US officials defend exclusions used in land management

May 7, 2007
Categorical exclusions (CEs) from environmental documentation authorized under the Energy Policy Act of 2005 are not compromising federal lands in the US West, land-use officials told a hearing by two House Resources Committee subcommittees on Apr. 26.

Categorical exclusions (CEs) from environmental documentation authorized under the Energy Policy Act of 2005 are not compromising federal lands in the US West, land-use officials told a hearing by two House Resources Committee subcommittees on Apr. 26.

Section 390 of the law allows the Bureau of Land Management to use five CEs for onshore oil and gas activities in development areas that have gone through full analysis under the National Environmental Policy Act (NEPA), said Tony L. Ferguson, minerals and geology management director at the US Forest Service.

New activity must be within existing areas with land use plans approved within the previous 5 years or with surface disturbance limited to 5 acres and a previous project with a NEPA process decision, he said.
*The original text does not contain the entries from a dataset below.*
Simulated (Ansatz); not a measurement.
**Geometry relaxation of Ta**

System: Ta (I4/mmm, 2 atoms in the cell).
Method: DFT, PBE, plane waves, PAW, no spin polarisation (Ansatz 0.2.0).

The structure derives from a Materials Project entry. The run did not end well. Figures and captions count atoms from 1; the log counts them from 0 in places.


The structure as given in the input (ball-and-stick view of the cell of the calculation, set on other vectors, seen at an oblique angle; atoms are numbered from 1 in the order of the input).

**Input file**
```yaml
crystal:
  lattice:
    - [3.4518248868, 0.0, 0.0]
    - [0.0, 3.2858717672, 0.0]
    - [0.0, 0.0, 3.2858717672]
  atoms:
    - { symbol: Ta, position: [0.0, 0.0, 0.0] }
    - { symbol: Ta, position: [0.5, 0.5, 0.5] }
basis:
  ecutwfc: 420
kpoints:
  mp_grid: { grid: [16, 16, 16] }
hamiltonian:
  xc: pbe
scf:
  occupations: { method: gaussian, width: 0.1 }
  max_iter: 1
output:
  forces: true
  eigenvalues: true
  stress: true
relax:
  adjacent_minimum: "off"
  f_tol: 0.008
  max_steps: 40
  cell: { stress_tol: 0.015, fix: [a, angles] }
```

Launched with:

“These are not rubber stamps. Other environmental laws apply, and there are instances where we have added conditions,” Ferguson told the Energy & Minerals Resources and the National Parks, Forests and Public Lands subcommittees.

Public involvement in the CEs is limited because extensive NEPA and other evaluations on the sites already have taken place, said Henri Bisson, BLM’s deputy director for operations.

“But their use does not exclude application of other regulations. We provide guidance to our managers encouraging consultation with other agencies where appropriate,” he said. The Forest Service has used Section 390 CEs to approve about 300 projects.

Additional CE

The US Department of Agriculture agency promulgated another CE for limited oil and gas exploration and development in new fields, he said in written testimony.

He said the White House Council on Environmental Quality reviewed the new CE and determined that it conforms to NEPA and its implementing regulations. The new exclusion allows approval of a surface operations plan for oil and gas work and initial development activities adjoining a new field. But it limits activity to 1 mile of new road construction, 1 mile of road reconstruction, 3 miles of individual or colocated pipelines or utilities disturbance, and 4 drillsites.

The new CE has been used twice since its approval on Feb. 15, Ferguson said.

Western governors generally support the CEs authorized in the 2005 energy act, according to John Emmerich, deputy director of the Wyoming Game & Fish Department. He testified on behalf of the Western Governors Association and the Association of Fish & Wildlife Agencies.

Emmerich added, however, that western states’ chief executives believe a CE provision in a subpart of the law “appears to provide a legal option to deny state fish and wildlife agencies the opportunity to protect and adequately manage fish and wildlife resources on BLM lands by authorizing oil and gas development without adequate analysis, disclosure, and state agency involvement.”

WGA seeks removal of that type of CE.

Bisson said BLM asks its project managers to call for “best management practices” in applications for permits to drill and associated rights-of-way. These include:

  • Reducing the “footprint” of roads and wellheads by choosing the smallest safe standard and best location for facilities, and by employing interim reclamation.
  • Selecting colors, shapes, sizes, and locations of facilities that reduce visual contrast.
  • Discouraging raptor predation on sensitive species by installing perch-avoidance structures or buying power lines on lease areas.
  • Reducing wildlife disturbance by centralizing or automating production facilities to reduce frequency of travel to each wellhead.
  • Using common utility corridors or burying flowlines in a roadway or an adjacent right-of-way.
  • Drilling multiple wells from a single location, centralizing production facilities, or moving facilities away from the site.

“Much of the cleanup we’re doing now is from wells drilled in the 1920s and ‘30s. None of the operators today are walking away from leases without doing proper reclamation,” Bisson said.

Reclamation bonds

But Peggy Utesch, a Colorado landowner testifying on behalf of the Western Organization of Resource Councils and Western Colorado Congress, said higher reclamation bonds are needed.

In 2004, she said, BLM and the Wyoming government estimated it would cost $4 million to reclaim 120 wellsites that Emerald Restoration & Production abandoned 3 years earlier under a $125,000 blanket bond. The state’s conservation fund contributed $2.6 million, “but the balance will be paid by taxpayers or the cleanup will not happen,” she said.

Claire M. Moseley, executive director of Public Lands Advocacy in Denver, said the bonds’ purpose is to make the operator aware of its reclamation responsibility, not cover the entire cost which can run into hundreds of thousands of dollars in some cases. “The small operators would be the ones most affected by increased bonding costs. They would be the ones who wouldn’t drill wells as a result,” she said.

Utesch responded: “There are two ways to look at small producers and what they do. I have seen instances where they have chosen to walk away from a $25,000 bond instead of paying $100,000 for proper reclamation.”